As dusk begins to fall, the sound of mallet striking board rings out over the grounds, and I shuffle over to the zendo for evening zazen, or meditation. You remove your shoes and place them on a shelf, then walk down the engawa (the exterior walkway, worn smooth by many bare feet) to the zendo's front entrance. You enter with your left foot first, bow, and fold your hands properly before proceeding to the other side of the zendo, where someone with a clipboard will assign you a seat. (The clipboard is only necessary in seasons when there are visitors, such as now; the regulars have regularly assigned seating.) Then you bow before entering the row you've been assigned, and bow to your seat before arranging the cushions, parking your bum on them, and rotating clockwise to face the plain white wall. You arrange your legs as close to the lotus position as you can manage, and maybe stretch a little, and then you stop moving for 40 minutes. Or at least, that's the idea.

The first ten or fifteen minutes of this are wonderful. It's been quite a while since I took time to just be still, to stop overthinking everything and just rest my mind. And here in this quiet place it is easy to be conscious of the Divine, of how beyond close and how beyond vast is God. This awareness is deeply joyous for me, and I silently revel in it.

Then, alas, my body catches up with me. My thigh is sore, my shoulder hurts, my neck is stiff, my ear itches. I can temporarily resolve many of these discomforts with a few moments' focus, concentrating on sending warmth and light to that painful joint or stretched muscle, but it's a short-term fix, and I end up spending the rest of the time chasing discomfort around my body and hoping it's over soon so I can lie down. I'm no meditation expert, but I'm pretty sure that's not the way this is supposed to work.

The session closes with a slow pattern of drumbeats and bells, and a small amount of singing/chanting words I do not understand. I return to my room feeling stiff, but stilled, and sleep much more soundly.

Wednesday, October 5, 2011

Settling In (or Not)

People carrying trays of food walk back and forth between kitchen and dining hall, and the rest of us loiter in the courtyard between, waiting for dinner. Many of us are drinking tea from the self-serve tea/coffee bar, with which I am utterly delighted.

Just look at all those tea options in the white jars!

Finally, everyone forms two lines facing each other, and at the signal of two sticks of wood clacking, all bow with hands pressed together. We proceed casually into the dining hall, each bowing once more before picking up a plate and silverware. Again this nudge toward mindfulness; it's like saying grace without words.

Dinner is some kind of amazingly delicious kale/garlic/cheese glop over rice, chips with salsa and guacamole, a tasty salad with grapefruit and jicama, and chocolate pecan pie with giant bowls of real whipped cream. Wow. I load my plate up and find an empty seat.

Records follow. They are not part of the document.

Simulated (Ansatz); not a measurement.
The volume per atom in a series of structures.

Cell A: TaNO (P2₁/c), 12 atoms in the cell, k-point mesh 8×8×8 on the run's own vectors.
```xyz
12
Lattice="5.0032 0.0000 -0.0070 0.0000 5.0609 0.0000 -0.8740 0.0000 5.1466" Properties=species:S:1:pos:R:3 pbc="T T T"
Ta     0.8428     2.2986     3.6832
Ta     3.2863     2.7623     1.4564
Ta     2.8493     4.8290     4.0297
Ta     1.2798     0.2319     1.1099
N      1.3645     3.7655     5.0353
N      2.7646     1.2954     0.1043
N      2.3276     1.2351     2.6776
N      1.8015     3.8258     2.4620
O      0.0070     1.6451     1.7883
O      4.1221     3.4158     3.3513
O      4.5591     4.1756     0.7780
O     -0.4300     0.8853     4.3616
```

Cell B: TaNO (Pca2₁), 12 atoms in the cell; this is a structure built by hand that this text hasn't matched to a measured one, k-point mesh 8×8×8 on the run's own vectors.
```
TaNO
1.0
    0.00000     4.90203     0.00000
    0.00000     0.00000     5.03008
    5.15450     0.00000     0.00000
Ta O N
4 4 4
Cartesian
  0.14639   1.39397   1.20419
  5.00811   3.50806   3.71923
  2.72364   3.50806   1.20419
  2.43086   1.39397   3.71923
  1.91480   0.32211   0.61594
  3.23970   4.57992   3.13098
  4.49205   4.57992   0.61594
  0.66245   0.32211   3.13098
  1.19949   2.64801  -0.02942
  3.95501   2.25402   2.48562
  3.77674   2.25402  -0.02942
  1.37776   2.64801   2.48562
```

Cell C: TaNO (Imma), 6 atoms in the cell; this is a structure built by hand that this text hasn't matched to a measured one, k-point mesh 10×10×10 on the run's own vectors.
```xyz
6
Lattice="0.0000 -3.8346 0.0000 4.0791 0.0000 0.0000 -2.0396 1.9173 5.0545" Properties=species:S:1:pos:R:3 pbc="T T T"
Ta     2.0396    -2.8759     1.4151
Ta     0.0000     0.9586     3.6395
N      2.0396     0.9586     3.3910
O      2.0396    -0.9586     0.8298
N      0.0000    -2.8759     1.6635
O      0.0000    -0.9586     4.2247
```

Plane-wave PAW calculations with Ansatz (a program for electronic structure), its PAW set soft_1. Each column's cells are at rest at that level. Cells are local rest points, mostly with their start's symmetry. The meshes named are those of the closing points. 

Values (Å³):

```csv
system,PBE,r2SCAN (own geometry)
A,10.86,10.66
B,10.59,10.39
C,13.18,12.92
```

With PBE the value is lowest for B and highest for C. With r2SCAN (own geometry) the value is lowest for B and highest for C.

Tassajara's year cycles from the busy summer months, when it opens to vacationers as a hot springs resort, to the austere winter season of study and meditation. Inbetween are the spring and fall work periods, when volunteers are invited in to help with cleaning, repairs, and preparation for the season to come. Just now, when everyone is dressed casually, it's impossible to guess who is a volunteer and who is a resident, let alone what sort of hierarchy exists within the monastery itself. My dinner companions turn out to be volunteers who have been here many times before. They are full of helpful information and interesting stories.

One tells about the great forest fire of 2008, when the entire facility was evacuated except for five monks, who chose to stay and protect the monastery from fiery doom. The story of how they successfully did so was published this year in a book called Fire Monks, which proves easily the most-talked-about book of this two-week session. It was written by "a friend of Tassajara," as one resident describes her, and during my time here I will discuss it with many people, all of whom seem to think it was quite well done. I'll acquire a copy from the bookstore at 10% off on my last day here, thinking, I'd like to write this kind of thing someday, and eventually even get around to reading it (though at the time of this writing, that last bit hasn't happened yet).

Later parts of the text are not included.